Perhaps this is a familar scene to you: The starting line looms a mere 12-14 hours away. You're sitting around the dining room table. The pasta and red sauce are steaming. The water glasses are full. The conversation is flowing. But what do well-tapered runners with too much energy and anxiety discuss the night before a race (or really over any social gathering involving the fleet of feet)? We talk about our training.
I found myself in this position before the Army 10-miler with some friends. To non-runners, this might seem dreadful, so much so that bamboo shoots under the fingernails may appear more pleasant. I remember Joel McHale making some comment on the Soup about his friends boring others with their marathon training tales *sigh*. But I love these conversations. Picture the scene from Once a Runner prior to the Wannamaker Mile when Bruce Denton and Frank Shorter are trading training stories...only less cool and much slower.
I always want to hear about how my friends and fellow runners are training, what they're eating (or not eating), and outlook for the next race, especially if we're toeing the line together. As I've mentioned in a previous post, we all arrive at that starting line from different places and for different reasons, and I love hearing about how people got there. It was over this meal when my friend brought out her new garmin watch, and her fiancee stopped the conversation whilst chuckling to himself. "What's so funny?" she asked.
"Runners," he said. "I can't believe how much we're geekin' out tonight on this stuff. It's great."

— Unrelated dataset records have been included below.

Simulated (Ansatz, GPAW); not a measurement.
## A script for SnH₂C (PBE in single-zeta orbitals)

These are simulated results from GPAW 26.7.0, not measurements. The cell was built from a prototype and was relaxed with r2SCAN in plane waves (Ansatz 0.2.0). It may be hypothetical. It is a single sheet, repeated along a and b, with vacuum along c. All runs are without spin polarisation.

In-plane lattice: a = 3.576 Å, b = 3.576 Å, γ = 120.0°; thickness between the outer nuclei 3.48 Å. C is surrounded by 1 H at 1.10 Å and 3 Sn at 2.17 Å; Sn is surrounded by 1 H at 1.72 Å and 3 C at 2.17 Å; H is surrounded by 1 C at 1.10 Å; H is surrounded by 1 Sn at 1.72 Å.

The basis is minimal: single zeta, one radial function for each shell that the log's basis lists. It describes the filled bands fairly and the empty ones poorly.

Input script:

Where am I leading you with this, you may be asking? Well, my fantastic parents indulged me this year and purchased a 16-week training plan put together by Greg McMillan to get me to the starting line in Hopkinton in April. I've been on the hunt for what training program I'd use. To get to the Vermont starting line, I used the Runner's World SmartCoach, and that worked very well - I qualified afterall. But since adding the variety of workouts to my plate over the last 10-weeks, I wanted something a bit more sophisticated and customized.
Once my dad gave me the green light, I had hit purchase mere seconds after hanging up the phone with him. Waiting in my inbox the next day was a seven page questionnaire asking about me, my running background, current training (over the past 16 weeks), upcoming goals, race I was prepping for, and on and on. It was intense and took me all weekend to fill out.
When I sent it back in on Monday morning, I eagerly checked my mail each time I saw I had a new message. Of course, this morning became the one morning I hadn't thought about it (a little banged up after a holiday party last night), and it had arrived.
I haven't gone through each workout yet. We'll file that under "Awesome Friday night plans while waiting for your wife to get home with her mother." But, that is actually my plan tonight, particularly because it came with a seven page document explaining the workouts, a nutrition guide, marathon specific runs...and more.
To say I'm excited (and geekin' out) would be the understatement of the week (considering how some of this week went). The bonus is that my dad and uncle will geek out with me as well on this. After opening the program, the next move was to hit the forward button. There's already a Sunday night phone call planned to discuss.
Readers and followers of this blog will recall how I like a good plan, and training plans have become a staple. There was a Mark Remy blog post earlier this year following a marathon he ran over one weekend. A coworker asked if he wanted to go for a run and it paralyzed him. Without a plan, who will tell him how far to run, how fast, and what type of run it should be? All valid questions.
With one week to go on my pre-buildup program, I started getting antsy. But now, I can sleep easy knowing that the next 16-weeks of my life will be planned out (running-wise that is), and it will be there for me, tacked to the fridge, each time I go into the kitchen.
Speaking of, it's time to eat! That's what happens when your boss let's you work a half day and you squeeze in an impromptu 12-miler since it's supposed to snow 10-20 inches this weekend. I say let it snow...and I'll see you on the golf course. If anyone needs me, I'll be geekin' out tonight with my shiny new training program!